Suzanne Miles is among those still waiting for justice, her legal advocates say. As a child, she was psychologically and physically abused by family members, according to her commutation application. Her homes as an adult were no better.
At 19, she met the father of her first child. During their relationship, according to her application, he choked and slapped her, and often forbade her from leaving their home. In 1983, less than a month after she gave birth to their daughter, she left him. The father of her second child—whom she began a relationship with in 1985—beat her and went into “drunken rampages,” according to the application. After their daughter was born, she left him as well.
“Being in situations of domestic violence, it’s like a roller coaster,” Miles, another Lewis & Clark client, told The Appeal in a phone call from Coffee Creek Correctional Facility. “I feel like I have learned more about myself while I’m in prison to know that I’m valuable in so many different ways that I would never allow somebody to treat me like that again. It’s a horrible way to have to learn that lesson.”
On Feb. 28, 2000, she bought a gun to kill herself, according to the application. Miles, who was suffering from depression, had begun taking the antidepressant Paxil, which her lawyers say contributed to her suicidal ideation and violent behavior.
The next day, Miles’s husband told her he wanted a divorce. She drove to his office. While he sat at his desk, she shot him. She then tried to kill herself, but the gun jammed. She shot him a second time, then drove to the police station and confessed, according to her application.
In 2002, Miles was convicted of murder and sentenced to 25 years to life. She volunteers in the hospice unit and trains service dogs to work with people with disabilities, according to the state Department of Corrections. She has never received a disciplinary infraction, according to the department.
“I agonize over the choices that I made, that I’ve taken Matt’s life and hurt my children,” said Miles, now 57. “That’s something that I wish I could change so I just try to be a better person every day because I don’t ever want to be a victim again and I don’t ever want to victimize anybody ever again.”

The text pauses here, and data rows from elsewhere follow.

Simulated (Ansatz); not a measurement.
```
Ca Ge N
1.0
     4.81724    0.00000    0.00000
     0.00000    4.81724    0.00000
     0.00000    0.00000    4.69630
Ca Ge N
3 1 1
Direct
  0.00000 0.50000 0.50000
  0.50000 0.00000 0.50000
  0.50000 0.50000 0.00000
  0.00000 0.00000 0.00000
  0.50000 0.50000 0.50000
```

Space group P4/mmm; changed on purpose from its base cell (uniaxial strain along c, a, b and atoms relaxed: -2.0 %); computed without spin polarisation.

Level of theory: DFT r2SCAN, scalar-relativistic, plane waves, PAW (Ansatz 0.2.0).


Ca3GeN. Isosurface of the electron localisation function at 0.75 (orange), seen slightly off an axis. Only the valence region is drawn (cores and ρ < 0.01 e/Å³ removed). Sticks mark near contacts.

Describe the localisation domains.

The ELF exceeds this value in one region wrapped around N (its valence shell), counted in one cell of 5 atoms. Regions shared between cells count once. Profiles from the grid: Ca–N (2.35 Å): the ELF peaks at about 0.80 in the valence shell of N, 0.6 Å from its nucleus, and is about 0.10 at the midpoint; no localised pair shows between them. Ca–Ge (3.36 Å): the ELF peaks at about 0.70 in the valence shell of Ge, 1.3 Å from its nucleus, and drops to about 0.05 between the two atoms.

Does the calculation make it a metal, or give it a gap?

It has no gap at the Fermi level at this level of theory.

In another application before Brown, attorney Mayhew told the story of Jerome Sloan: After his mother kicked him out when he was 13, he was homeless for much of his teenage years. In 1994, at 19, Sloan was sentenced to life without parole for the murder of Roger Penn who was killed during a robbery. Sloan has accused his co-defendant Robert Kelley of shooting Penn, and Kelley has accused Sloan of shooting Penn.
Now 45, Sloan leads classes on restorative justice and conflict resolution. “Most of my work here is based around helping young gang members turn their life around,” he wrote to Brown. “I can connect with those young men easier than most because I used to be just like them: a misguided, angry, miserable young adult.”
Sloan, a painter, has also taught art classes to fellow prisoners, according to the Department of Corrections. Art, he wrote to Governor Brown, “changed my life and I want to use it to help change others.”
In 2016, he met Penn’s son, David Penn, who supports Sloan’s application requesting that Brown commute his sentence to life with parole.
“Jerome clearly has worked hard to become a better man which is what should define him,” Penn wrote in a letter to Brown, included in Sloan’s application. “For Jerome to be able to take all that he has learned and who he has become, due in part to my father’s murder, and turn it to good, that would bring meaning to it.”